The Senate’s monumental passage of the Infrastructure Investment and Jobs Act, a comprehensive bipartisan infrastructure bill that promises to modernize the nation’s physical and digital infrastructure while creating thousands of American jobs, was just the beginning.
Now, the House needs to take hold of the baton and deliver on Washington’s promise to upgrade and strengthen the nation’s infrastructure. Lawmakers in the House needs to build on the solid foundation laid by the Senate to prioritize cybersecurity’s critical role in the future of the nation’s infrastructure.
The Infrastructure and Investment and Jobs Act provides a significant cybersecurity focused investment, a much-needed whole of government approach to applying that investment, and a clear emphasis on support for the cybersecurity requirements of state and local governments.
Cybersecurity needs to remain front and center in Congress for the foreseeable future. The Senate set the example. The technology industry is asking the House to do the same and protect the nation’s physical and digital infrastructure.
Key elements in the Infrastructure Investment and Jobs Act that need to be part of any legislation coming out of the House include:
Cybersecurity must be a core part of federal infrastructure modernization efforts.
As Congress and the White House negotiate an infrastructure package, this once-in-a-generation federal investment must include significant funding to ensure that our nation’s infrastructure is resilient to all potential harms, including cyber threats. It should contain legislative provisions that will secure our connected critical infrastructure, enable robust interoperability, and ensure our society's backbone can safely support technological advances.

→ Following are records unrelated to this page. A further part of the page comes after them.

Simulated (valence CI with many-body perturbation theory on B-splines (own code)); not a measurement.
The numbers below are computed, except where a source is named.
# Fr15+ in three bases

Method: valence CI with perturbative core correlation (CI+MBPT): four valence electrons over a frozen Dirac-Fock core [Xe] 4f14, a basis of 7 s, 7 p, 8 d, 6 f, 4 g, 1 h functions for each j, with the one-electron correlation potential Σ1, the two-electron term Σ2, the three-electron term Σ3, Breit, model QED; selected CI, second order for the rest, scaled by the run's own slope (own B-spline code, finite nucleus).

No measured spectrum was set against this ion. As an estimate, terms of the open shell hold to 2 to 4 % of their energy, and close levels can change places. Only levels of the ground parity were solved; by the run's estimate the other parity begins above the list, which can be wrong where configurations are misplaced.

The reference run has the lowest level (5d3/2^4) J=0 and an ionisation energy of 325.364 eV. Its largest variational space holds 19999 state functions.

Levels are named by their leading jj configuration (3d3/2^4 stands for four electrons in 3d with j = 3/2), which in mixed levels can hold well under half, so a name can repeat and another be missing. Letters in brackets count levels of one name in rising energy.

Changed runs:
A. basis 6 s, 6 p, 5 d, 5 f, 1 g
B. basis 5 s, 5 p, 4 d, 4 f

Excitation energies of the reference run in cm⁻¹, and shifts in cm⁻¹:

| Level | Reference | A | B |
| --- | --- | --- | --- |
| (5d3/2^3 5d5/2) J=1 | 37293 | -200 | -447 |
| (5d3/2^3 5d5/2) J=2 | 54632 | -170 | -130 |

Investing in the resilience of U.S. infrastructure and protecting our systems from foreign and domestic cyber threats supports American infrastructure, American jobs, and national security all at once.
Funded projects or programs must incorporate baseline cybersecurity protections.
Public entities and critical infrastructure owners receiving funding from an infrastructure package should be made to conduct a cybersecurity risk assessment against the National Institute of Standards and Technology (NIST) Framework for Improving Critical Infrastructure Cybersecurity. All projects need to identify any gaps between current cybersecurity posture and an improved posture based on the assessment. The results of the risk assessment should be used to develop a remediation plan to close identified gaps, including by deploying fundamental risk-based vulnerability management practices.Bottom line: Any public or private entity that secures funding needs to implement the cybersecurity protections outlined by Deputy National Security Advisor for Cyber and Emerging Technology Anne Neuberger in her June 2 memo.
State and local governments need cybersecurity grant programs.
To provide necessary resilience across all communities, there must be cybersecurity grant programs for state and local governments. While Rep. Yvette Clarke (D-NY) has introduced the bipartisan State and Local Cybersecurity Improvement Act (H.R. 3138), which provides a potential model for such a grant program, the Senate’s infrastructure bill is more comprehensive and allocates $1 billion more in funding.
In addition to important elements in the Senate’s bill, the House has an opportunity to expand the federal government’s approach to making cybersecurity a top priority. The most significant opportunities focus on emerging technologies such as artificial intelligence and machine learning, the creation of a federal Software Bill of Materials, and a greater investment in training the cybersecurity workforce the nation needs.
AI and machine learning are vital to creating new powerful cybersecurity tools for governments and businesses. Congress needs to support the deployment of emerging technologies and professional services to prevent and respond to cyberattacks. Legislation should support the use of vulnerability management, intrusion detection and endpoint security tools.
There is also a need for a Software Bill of Materials (SBOM), which can be an effective means for improving the integrity and security for software enabling the critical connected infrastructure supported under President Biden’s Executive Order (EO) 14028 on Improving the Nation’s Cybersecurity.
And finally, the U.S. must invest in the cyber workforce to ensure government agencies and businesses have the skilled workers needed to protect the U.S. The nation is expected to face a shortage of 1.8 million skilled cybersecurity workers by 2022, making educating the next generation of cybersecurity professionals imperative to our future national and economic security.
It is critical that the federal government continue to invest in cybersecurity training for government employees, while also seeking creative ways to fill ongoing gaps in the cyber workforce.
The Senate’s Infrastructure Investment and Jobs Act aims to strengthen the nation’s cybersecurity defenses and protect both governments and businesses. The House needs to follow the Senate’s lead and pass the bill or deliver legislation that goes even further.
David Logsdon is a senior director at CompTIA responsible for the Federal Procurement Council and Federal Cybersecurity Committee.